FOI: If you’re going to redact, at least do it properly…

I guess there are two ways of looking at the habit of redacting information from documents released under the Freedom of Information Act. On one hand it’s a nuisance because you don’t get all the information you want, but on the other hand if bits of information weren’t redacted, you wouldn’t be getting any information at all because the whole document would have been blocked from release.

Either way, some good news today from the Information Commissioner’s office, which has released some new guidance on extracting information and redacting information. It’s guidance for FOI officers really, not journalists, but it could prove very handy.

As we know, there’s a £450 cost cap on FOI requests to any organisation covered by FOI other than a government department. And while that guidance states that the time spent extracting information from a document can count towards the £450 limit, the cost of redacting information – ie blocking out in black the bits which can’t be released – can’t be.

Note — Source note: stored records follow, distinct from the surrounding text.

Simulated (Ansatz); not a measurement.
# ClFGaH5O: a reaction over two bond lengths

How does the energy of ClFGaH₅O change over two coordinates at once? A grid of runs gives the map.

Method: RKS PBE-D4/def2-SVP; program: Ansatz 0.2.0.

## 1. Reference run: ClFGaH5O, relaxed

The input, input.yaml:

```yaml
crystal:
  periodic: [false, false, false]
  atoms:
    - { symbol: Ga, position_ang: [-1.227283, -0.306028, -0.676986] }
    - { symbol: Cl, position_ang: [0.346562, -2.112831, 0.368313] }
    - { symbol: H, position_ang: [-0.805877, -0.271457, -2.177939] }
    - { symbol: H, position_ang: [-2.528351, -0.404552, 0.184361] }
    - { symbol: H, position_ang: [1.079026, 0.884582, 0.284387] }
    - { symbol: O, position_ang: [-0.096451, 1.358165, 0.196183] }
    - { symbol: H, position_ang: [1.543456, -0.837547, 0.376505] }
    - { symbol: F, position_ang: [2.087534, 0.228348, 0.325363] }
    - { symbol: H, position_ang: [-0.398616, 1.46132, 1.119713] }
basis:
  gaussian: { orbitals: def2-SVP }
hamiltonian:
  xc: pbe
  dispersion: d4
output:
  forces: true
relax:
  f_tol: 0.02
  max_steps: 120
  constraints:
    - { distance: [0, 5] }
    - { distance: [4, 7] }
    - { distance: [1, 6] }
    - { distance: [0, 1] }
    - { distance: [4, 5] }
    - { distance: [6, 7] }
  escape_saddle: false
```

That’s good news for journalists in my book – any admin which can’t be charged for surely makes it more likely we’ll get the information we ask for.

As for the FOI officer who redacted the signature of an MP but kept in ‘from the office of Andrew Turner’ on a letter regarding Digital Britain in which Peter Mandelson is called Herr Dictator Mandelweasel, perhaps it’s worth remembering that if a job is worth doing, it’s worth doing properly!

One comment

  1. A Camden council person made a huge error a few years back when releasing a sensitive redacted report into the public domain – the report in PDF format when transfered onto a different format (word) clearly showed all the redacted words including the names of various council workers who had been investigated.